Posted: Mon Aug 13, 2007 4:58 pm
by mak
Hi there,

I've been through most of the tutorials in the help files and feel a little more comfortable using anime studio pro but I have a question....

if you have 2 or more poses of 1 character like front, side and back, all rigged with bones ready for animation - and you want to make the character turn from one direction to another or 360 using all the poses already built, how do you show only the front pose, side pose, then back pose, then side and then front again... on one timeline?? how would you go about doing this??

I saw some other animations just cut from shot to shot if a character changes direction, is that because it can't be done in anime studio??

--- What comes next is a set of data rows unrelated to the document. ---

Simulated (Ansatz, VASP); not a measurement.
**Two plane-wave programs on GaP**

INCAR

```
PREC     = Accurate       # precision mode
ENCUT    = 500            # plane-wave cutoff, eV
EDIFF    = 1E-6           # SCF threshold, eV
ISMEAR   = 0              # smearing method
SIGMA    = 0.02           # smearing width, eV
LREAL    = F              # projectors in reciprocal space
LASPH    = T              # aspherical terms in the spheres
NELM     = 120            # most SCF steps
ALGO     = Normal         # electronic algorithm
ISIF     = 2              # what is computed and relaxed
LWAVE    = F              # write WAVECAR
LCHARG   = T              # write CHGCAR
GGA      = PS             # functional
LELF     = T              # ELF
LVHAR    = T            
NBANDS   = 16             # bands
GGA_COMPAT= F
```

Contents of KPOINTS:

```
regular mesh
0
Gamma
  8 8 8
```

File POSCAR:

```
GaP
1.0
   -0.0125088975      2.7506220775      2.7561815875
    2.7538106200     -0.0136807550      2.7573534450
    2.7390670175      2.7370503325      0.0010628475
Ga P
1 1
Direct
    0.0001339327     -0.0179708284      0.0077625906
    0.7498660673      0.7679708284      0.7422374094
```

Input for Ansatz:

and they resort to building seperate files or shots for each part of the story, or can you have all of your shots, your whole animation in one file??

I hope someone can help me answer these questions as I have a huge project on over the next 2 years and I need to get started in the right direction :)

Please can you try to address all of my questions so I don't miss out any info, thanks alot, hope someone can help...

thanks alot

Lee

Posted: Mon Aug 13, 2007 7:10 pm
by Genete
You said that every pose is rigged with bones ready for animation... So they must be in separate bone layers each.
Just place each pose bone layer into a switch layer and show only a pose every time.
Switch layers only show one of its child layers at the same time. To show another child layer in another frame (and hide the rest) just insert a switch keyframe (right click the switch layer and select the child layer by its name or press the switch layer button and go to "Active child" drop down list below the menu at the main window).

Alternatively you can use visibility of the pose bone layers through the time but in that case you have to do that manually. Maybe you need to have more than one pose at the same time (for example if your character is looking itself to a mirror). Then need to go to manual visibility.
-G

Posted: Mon Aug 13, 2007 7:13 pm
by heyvern
There are really just few ways to turn a character:

Draw each frame by hand between the two views.

Create a "3D" character and turn it.

Use a morphing technique to create an interpolated sequence from one frame to another.

Or in my case, use bones to simulate a "3D" turn.

Each of the examples have limitations and benefits. The hand drawn turn gives you maximum control over the entire process. You can make the turn look exactly the way you want.

The "3D" option is a lot of work and limited by an applications support of 3D.

Morphing is probably the most popular option used in AS, at least for head turns anyway. You use a copy of one view and move the points around to create another view then use interpolation in a switch or just point motion to interpolate the motion.

If you don't need completely smooth interpolation you could draw a few frames of the turn and run through them quickly to "hide the steps" or use motion blur. This would be a sort of hybrid version of entirely hand drawn and interpolated shapes. In this case the shapes don't need to match perfectly since there really wouldn't be a smooth interpolation.

I and some others on the forum have started using bones and constraints in AS to distort the points in a logical way to create the illusion of a head turn. This method probably has the most flexibility, but it is still difficult to get a complete turn in one step.

A head or body turn can be done in AS. The technique or processes difficulty is based on what you need for the final look.

If you look at many cartoons or animations (Esurance commercials for example) there are very few actual smoothly interpolated "turns". The turn is quick and maybe motion blurred but it is still VERY EFFECTIVE.

A style of the animation that is more "disneyesqe" or "smooth" would require more effort than a style that is more "anime" and lower "FPS".

-vern

Posted: Mon Aug 13, 2007 8:33 pm
by mak
thanks for the replies!!

Genete, the idea of a switch is what I'm after, is there anymore details on the net about how to use the switch?? Think thats the way to go. thanks

heyvern, thanks alot for the help but I'm not looking for a shape morph between stages of turning, just looking for the concept of changes poses on one character to imply a turn has taken place. Only showing one pose at a time.

thanks guys, more info on the switch would be great, ill play around in work tomorrow with it!